Content written by Rev. Micah James, CCA
One of the hardest things a church has to do, in its administrative care taking, is accurately projecting and communicating income (aka gifts) to the ministry. Being in the volatile world of non-profit income, most church’s major form of income is in the form of donations and gifts. While some communities shy away from a deep analytical look at giving trends, it can be widely beneficial when being transparent and open with your community about the financial needs of the church.
So where do you start?
- Do some digging – I would urge you to get as many years of giving data as you can. When analyzing giving trends for the first time, I encourage you to have 5 years of data. More would be a great, but can be overwhelming at the start. So try to dig up five years of information on the following: number of giving units, total dollars given by week or month, total expenditures by category by week or month, and special events/programs in that time period that would influence giving (Easter, Anniversary Sunday, etc.)
- Chart it Out – Start simple and do a week-to-week comparison of the data. This might take you a while to chart, so use a template to make it easy. (Get our template here) Be sure you are comparing apples to apples, such as in the church-world be sure you are comparing Sunday 1a to Sunday 1b, same Sunday different years.

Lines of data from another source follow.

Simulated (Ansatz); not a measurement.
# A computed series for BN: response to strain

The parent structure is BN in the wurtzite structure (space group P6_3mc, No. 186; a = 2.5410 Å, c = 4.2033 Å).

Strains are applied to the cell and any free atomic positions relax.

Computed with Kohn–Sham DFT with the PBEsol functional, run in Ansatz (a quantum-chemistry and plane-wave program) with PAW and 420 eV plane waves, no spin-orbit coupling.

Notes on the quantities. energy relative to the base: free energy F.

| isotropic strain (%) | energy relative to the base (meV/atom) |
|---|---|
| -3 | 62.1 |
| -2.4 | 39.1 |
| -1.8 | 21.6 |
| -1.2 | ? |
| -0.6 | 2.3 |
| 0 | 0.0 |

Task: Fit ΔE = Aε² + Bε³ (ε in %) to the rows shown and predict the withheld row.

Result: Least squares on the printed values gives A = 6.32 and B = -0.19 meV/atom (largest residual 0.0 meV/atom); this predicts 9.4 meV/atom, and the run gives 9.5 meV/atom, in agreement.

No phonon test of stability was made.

- Look for Outliers – In every group there is going to be one that is way different from the others. Highlight it and go research the events surrounding that event. Did a new minister come or a tenured minister retire? Was there a weather event? Was there a special call to give or a special project doing fundraising? Sometimes history can tell you more about the data than the data can.
- Trendy or not? – Now look for trends, simple trends. Sure you can do more in-depth analysis if you like, but do the big picture work first. Are there seasons where giving is always up? Are there seasons where giving is always down? What might you do or communicate differently during these times to be a better steward of the resources you have? If these trends happen regularly and consistently, how can you plan for them so that your ministry will be well sustained through these periods?
Analyzing giving trends is fruitful, when you do it consistently and with the eye of steward. Good luck and happy data crunching.